[llvm] r268227 - Enable the X86 call frame optimization for the 64-bit targets that allow it.
David L Kreitzer via llvm-commits
llvm-commits at lists.llvm.org
Mon May 2 06:45:25 PDT 2016
Author: dlkreitz
Date: Mon May 2 08:45:25 2016
New Revision: 268227
URL: http://llvm.org/viewvc/llvm-project?rev=268227&view=rev
Log:
Enable the X86 call frame optimization for the 64-bit targets that allow it.
Fixes PR27241.
Differential Revision: http://reviews.llvm.org/D19688
Added:
llvm/trunk/test/CodeGen/X86/movtopush64.ll
Modified:
llvm/trunk/lib/Target/X86/X86CallFrameOptimization.cpp
llvm/trunk/lib/Target/X86/X86InstrInfo.cpp
Modified: llvm/trunk/lib/Target/X86/X86CallFrameOptimization.cpp
URL: http://llvm.org/viewvc/llvm-project/llvm/trunk/lib/Target/X86/X86CallFrameOptimization.cpp?rev=268227&r1=268226&r2=268227&view=diff
==============================================================================
--- llvm/trunk/lib/Target/X86/X86CallFrameOptimization.cpp (original)

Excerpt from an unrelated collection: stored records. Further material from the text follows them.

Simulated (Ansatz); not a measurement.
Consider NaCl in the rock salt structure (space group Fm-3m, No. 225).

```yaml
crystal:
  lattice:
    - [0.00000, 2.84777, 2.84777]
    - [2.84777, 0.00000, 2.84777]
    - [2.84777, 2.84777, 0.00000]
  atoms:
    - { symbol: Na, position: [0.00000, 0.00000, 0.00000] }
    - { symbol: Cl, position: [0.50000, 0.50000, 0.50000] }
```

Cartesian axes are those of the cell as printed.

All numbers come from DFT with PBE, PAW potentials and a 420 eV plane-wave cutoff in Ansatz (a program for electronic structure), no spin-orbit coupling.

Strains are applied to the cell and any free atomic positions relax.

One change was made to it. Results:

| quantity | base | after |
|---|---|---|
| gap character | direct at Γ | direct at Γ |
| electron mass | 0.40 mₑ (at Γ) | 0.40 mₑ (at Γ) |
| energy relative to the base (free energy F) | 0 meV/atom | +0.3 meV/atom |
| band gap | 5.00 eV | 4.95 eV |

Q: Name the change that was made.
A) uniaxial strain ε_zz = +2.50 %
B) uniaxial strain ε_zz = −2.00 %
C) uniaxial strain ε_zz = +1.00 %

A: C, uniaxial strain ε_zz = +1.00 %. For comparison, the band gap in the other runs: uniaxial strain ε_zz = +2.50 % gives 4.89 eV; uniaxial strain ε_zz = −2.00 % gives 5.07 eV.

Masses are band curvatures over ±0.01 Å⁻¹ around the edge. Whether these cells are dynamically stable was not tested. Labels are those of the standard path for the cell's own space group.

+++ llvm/trunk/lib/Target/X86/X86CallFrameOptimization.cpp Mon May 2 08:45:25 2016
@@ -105,7 +105,7 @@ private:
const TargetInstrInfo *TII;
const X86FrameLowering *TFL;
const X86Subtarget *STI;
- const MachineRegisterInfo *MRI;
+ MachineRegisterInfo *MRI;
unsigned SlotSize;
unsigned Log2SlotSize;
static char ID;
@@ -125,14 +125,6 @@ bool X86CallFrameOptimization::isLegal(M
if (NoX86CFOpt.getValue())
return false;
- // We currently only support call sequences where *all* parameters.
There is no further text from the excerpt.